I have a Rails App that is hitting a fairly big database (several
million rows of data).
The app runs really well as I have enough ram on the servers to have
enough mongrels running and enough fully primed instances of postgres
up with several of the more commonly used tables up in RAM), but I hit
one performance brick wall that I am not sure how to get around.
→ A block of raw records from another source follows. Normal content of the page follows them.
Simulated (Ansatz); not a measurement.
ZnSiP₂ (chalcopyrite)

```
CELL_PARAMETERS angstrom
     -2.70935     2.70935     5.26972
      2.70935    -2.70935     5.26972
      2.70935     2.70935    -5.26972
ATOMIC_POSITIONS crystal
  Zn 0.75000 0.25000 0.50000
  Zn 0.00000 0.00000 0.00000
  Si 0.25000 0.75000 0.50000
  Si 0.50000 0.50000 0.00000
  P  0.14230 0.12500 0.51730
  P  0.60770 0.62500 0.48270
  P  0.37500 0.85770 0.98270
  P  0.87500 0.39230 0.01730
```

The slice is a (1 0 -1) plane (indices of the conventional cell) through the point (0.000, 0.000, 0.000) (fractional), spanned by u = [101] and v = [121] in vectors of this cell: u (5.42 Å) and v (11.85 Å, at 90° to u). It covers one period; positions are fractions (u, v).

If a user requests one of our larger queries (which can take up to 2-3
minutes to run), that mongrel is blocked as rails is chugging away
with postgres getting the resulting data set. I have tuned the query
(it now takes 2-3 minutes instead of 8-15) and have the correct
indices on the tables etc. I am sure I can do more here, but it is
diminishing on the speed returns.
The problem is not so much the response time to the user who is doing
the query as they know that this query will take time and this is
expected. It is done via an AJAX call and they get some progress
information.
The problem is that the apache server then takes the next incoming
requests and sends them off to the mongrels in turn, it wraps around
all the mongrels and tries to serve again to this mongrel that is
doing the long query and so the second user gets blocked waiting for
the first query to finish.
One handling would be multi threaded rails app, but I am sure there is
a better option.
I tried setting the Apache balancer to max=1 but this didn't seem to solve it.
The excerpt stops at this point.